Since 2006, men’s social club Gamma Sigma Phi has won seven Sing Song titles, including several consecutive wins in the late 2000s. They won last year as well, so the pressure is on to create another winning act as Mailmen for this year’s theme On The Town.
With so many wins in recent years, GSP is also quickly catching up to the men of Galaxy, who hold the record for the most Sing Song wins with 25, while GSP has 18.
GSP Sing Song Director Kirk Farrell said GSP has been so successful in recent years because of several reasons, including numbers, talent, creativity and a strong will to win. Having a well-rounded and competitive act, along with hours of practice, will allow the group to perform their best on stage this weekend, he said.
“None of our victories come easy,” said Farrell, senior youth and family ministry major from Richardson. “We always work really hard and buy in to the Sing Song process. The men of GSP have a strong commitment to excellence in all that we do, and Sing Song is no different.”
The road to victory starts long before the practices begin, and winning isn’t even the main goal of the group. Instead, the men focus on working hard and showcasing their ability, and if they do that, Farrell said they will walk away as champions.
Galaxy director David Martinez said despite the recent drought of Sing Song titles, they hope to continue the tradition of being the winningest men’s club by changing their attitude and setting higher standards for themselves this year.
“I think we’ll stand out because we made an act everyone can relate to,” said Martinez, sophomore kinesiology and biblical studies major from Houston. “There’ll be a lot of parents in the audience, and I think when they hear us they’ll be able to pick out little jokes and reflections of personal experience that can be meaningful and humorous. We set out to make an act for the people and we had a blast doing it.”
Downstage co-chair Alyssa Timmons said the key to a great Sing Song act is usually found in the leaders of the act.
“If an act has great, creative leaders that people will respect, there’s potential to have a killer act,” said Timmons, senior marketing and management major from Lubbock. “Of course the vocals, appearance and other things are what is tied into the physical aspect of winning, but it’s ultimately who leads the group that can bring them to victory.”
Timmons has already seen all the acts, including both Galaxy and GSP, and said all the men’s clubs have stepped it up this year and will make for a a great, competitive show.

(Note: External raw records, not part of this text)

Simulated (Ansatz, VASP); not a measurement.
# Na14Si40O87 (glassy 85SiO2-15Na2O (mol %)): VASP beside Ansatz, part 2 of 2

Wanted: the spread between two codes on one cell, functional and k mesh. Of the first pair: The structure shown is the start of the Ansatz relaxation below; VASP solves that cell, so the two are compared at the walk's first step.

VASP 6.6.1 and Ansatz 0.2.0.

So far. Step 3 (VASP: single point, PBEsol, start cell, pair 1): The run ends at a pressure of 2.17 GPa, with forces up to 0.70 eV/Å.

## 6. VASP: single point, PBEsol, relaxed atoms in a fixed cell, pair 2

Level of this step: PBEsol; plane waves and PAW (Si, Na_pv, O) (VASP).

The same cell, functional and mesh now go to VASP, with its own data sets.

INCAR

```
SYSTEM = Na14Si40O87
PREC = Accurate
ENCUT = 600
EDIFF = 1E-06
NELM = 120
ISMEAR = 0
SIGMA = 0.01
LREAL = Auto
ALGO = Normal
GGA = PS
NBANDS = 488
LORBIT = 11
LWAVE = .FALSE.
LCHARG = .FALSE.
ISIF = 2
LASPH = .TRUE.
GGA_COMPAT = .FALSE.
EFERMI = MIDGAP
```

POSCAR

“A victory is by no means guaranteed to us,” Farrell said. “We’re facing some of our toughest competition in recent years. However, winning has never been my top priority. From the start I’ve told my guys that I’m not asking for them to give me the best. I am asking for their best. There’s a huge difference. When we become so focused on winning, we lose sight of our mission.”
Farrell is no stranger to the job of Sing Song director””he directed the freshman act three years ago, but directing a men’s club is very different because there are a lot of members and alumni who expect a win from GSP, he said.
“The biggest challenge for me is to maintain balance,” Farrell said. “Balance between Sing Song and the rest of my life, between competition and fun and between being a friend and a leader. It’s doable, but by no means easy.”
Farrell also added he can’t wait until Sing Song is over so he can nap for 6-8 days straight.
“I just keep my mind focused on my goals and do what I need to get done. Win or lose, I’ll be proud of our act and proud to have directed the men of Gamma Sigma Phi.”